Marseille, France

Marseille is France’s second city, but according to les Marseillais, Marseille is a place unto itself.

Coming from the shiny Côte d’Azur, a place that infuses the best of all that is French and Mediterranean, Marseille is a different world. It has its own culture, its own rhythm, its own look and feel. Sure, while there are some inescapable French trappings (rosé), Marseille is a distinct place along the Mediterranean coast.

Keith and I picked up our rental car in Nice and drove past notable places like Cannes, Saint-Tropez, Grasse, en route to Marseille. We stopped quickly at the Marseille airport to pick up Abby and Szymon, who arrived from Belgium and were joining us for most of the rest of our time in France. It’s so much fun to rendez-vous with people you know while you’re traveling. It was also so much fun to be able to exclaim «Bienvenue en France !» like you’ve been welcoming people to the country for your whole life.

Once in Marseille, we immediately set out to visit a few neighborhoods, notably Panier and Cours Julien, as well as to see the old port in the center of the city. Marseille has a reputation for being rough around the edges, gritty, a wasteland and a waste of time—a straight up dangerous place to visit. Coming from Chicago, living there the majority of the time, I get it: crime happens. But just as I’d never tell people to not visit Chicago because of the crime, I’d never not visit Marseille because of the crime. Be a smart traveler, and enjoy everything these intensely cultural cities have to offer. Marseille is vibrant, pulsing, intoxicating. Music and smoke fill areas like Cours Julien and you can’t help but gravitate towards it.

It’s also relaxing and picturesque. One day we took a ferry out to les Îles du Frioul to have a picnic and wander around Château d’If, which is a fortification build to in part secure Marseille’s port from invaders. It also was the setting for The Count of Monte Cristo. I wanted to go to the calanques but I’ll save that for next time I’m in Marseille since you pretty much need to visit them by boat in the summer. Our ferry trip sufficed and the picnic we had on Îles du Frioul was a lot of fun… and delicious.

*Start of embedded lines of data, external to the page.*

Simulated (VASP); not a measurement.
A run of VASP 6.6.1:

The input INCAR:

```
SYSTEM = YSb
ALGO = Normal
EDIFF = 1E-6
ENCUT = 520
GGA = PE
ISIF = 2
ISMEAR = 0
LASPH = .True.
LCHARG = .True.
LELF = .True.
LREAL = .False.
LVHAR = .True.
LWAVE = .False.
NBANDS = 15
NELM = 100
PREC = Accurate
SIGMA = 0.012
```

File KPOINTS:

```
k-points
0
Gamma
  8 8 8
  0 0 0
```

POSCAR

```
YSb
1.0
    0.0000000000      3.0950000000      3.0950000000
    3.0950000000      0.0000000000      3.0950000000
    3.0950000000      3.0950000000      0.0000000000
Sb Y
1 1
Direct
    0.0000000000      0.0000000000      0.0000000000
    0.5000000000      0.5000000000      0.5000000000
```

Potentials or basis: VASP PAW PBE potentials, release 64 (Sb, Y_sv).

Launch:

So I guess I should mention the food. Marseille is famous for bouillabaisse, the fish stew made up of at least three/four specific fish plus shellfish; though it’s hotly debated which fish exactly. All will agree that to get very good bouillabaisse, you need high quality olive oil, and classic Provençal flavors like tomatoes, leeks, garlic, saffron and herbs to provide the essential flavor of bouillabaisse. To get very good, authentic bouillabaisse you’ll pay a lot for it and you may need to order it in advance. Apparently there’s a charter of restaurants who prepare authentic bouillabaisse (compared to those at tourist traps), so perhaps I’ll check one or two out the next time I find myself in Marseille. Bourride is an alternative to bouillabaisse.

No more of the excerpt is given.